We’ll move on then. The film that always makes you laugh?
“Meet The Fockers.” No, the first one, “Meet The Parents.” I just laugh at it, I saw it on an airplane, out loud where people are looking at me. It’s a split with that and “Shrek,” cos I embarassed myself on an airplane with that too.
I had the opposite experience, with “Up.” It was the third time I’d seen it, on a plane, and I was sobbing within five minutes.
With me, I just started laughing so loudly, I had my headphones on. I was traveling with Stephanie James, who played Leanne in [Asante’s first feature] “A Way Of Life,” and she looked at me, she was sixteen at the time, like I was the biggest embarrassment to her. It’s so funny, going from Michael Haneke to “Shrek”!
What film scared you the most?
"Copycat," with Harry Connick Jr. When he puts the noose around her neck in the toilet. And when he makes the throat-cutting gesture to her at the back of her conference. Me and my sister do that to each other on Christmas Day. We do it cos we’d seen it, for the 20th time probably, but it still scares us, but just before Christmas Day one year, and my nephew was about four years old. And across the dinner table, I’d picked up a spoon and done that gesture to her, and then a few minutes later, we saw my nephew doing it to his little sister, and we were like ‘oh no, what have we done!’ But that movie scares the shit out of me, I really felt her sense of being hunted, and how crazy he was. Harry Connick Jr’s brilliant in that movie. But now, I can’t go to toilets that have that gap above the door, cos of the noose.

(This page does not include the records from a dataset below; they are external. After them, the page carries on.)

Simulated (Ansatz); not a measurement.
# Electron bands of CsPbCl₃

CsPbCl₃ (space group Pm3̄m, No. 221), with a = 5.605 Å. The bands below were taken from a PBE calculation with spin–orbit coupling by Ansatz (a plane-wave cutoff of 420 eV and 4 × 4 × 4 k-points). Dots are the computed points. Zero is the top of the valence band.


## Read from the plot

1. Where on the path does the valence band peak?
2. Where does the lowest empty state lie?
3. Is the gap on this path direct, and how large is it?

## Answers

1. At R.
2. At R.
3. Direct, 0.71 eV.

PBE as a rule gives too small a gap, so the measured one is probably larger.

I feel like it’s one of the few of those mid-90s “Silence of the Lambs” rip-offs that really work.
Yeah, it’s very very hard to find something like that really works, but it really does. I remember my first time watching it, and it was a real fear, but a joyous fear.
What film do you love that people probably wouldn’t expect you to love?
Probably “Love Actually.” My step-daughter is now obsessed with it as well, and had to write an essay on it for her English class at school, she’s Danish. Totally off her own back, she’s obsessed with it. “Notting Hill” didn’t really do it for me, but yeah, “Love Actually,” some people complain and say it’s too long, but I love the length of it. And it does make me cry, I find it heartwarming. I wouldn’t have gone to see it, but I saw it cos I was on a BAFTA jury, for Best British Film, and I loved it.
What film did you not like at first, but then came to love?
“The Usual Suspects”. I didn’t get it the first time I saw it. Second time, I was like ‘what the fuck is wrong with me?’ I think the first time, I was a bit tired, a bit jetlagged, and I didn’t follow it, and I feel like a fool now. I’ll call myself a fool before anyone else does.
What was the last film you saw that you really loved?
It’s a toss-up between “August Osage County” and “Dallas Buyers Club.” I’ll go with ‘August,’ which is less obvious. I loved Julia Roberts in it, I loved Meryl Streep in it, and I’m not someone who loves her in everything, I’m not one of those. I loved Juliette Lewis in it.
The other sister, Julianne Nicholson too.
Yeah. It was so not what I was expecting, and I liked that.
“Belle” is still in U.S. theaters, and opens in the U.K. on Friday June 13th.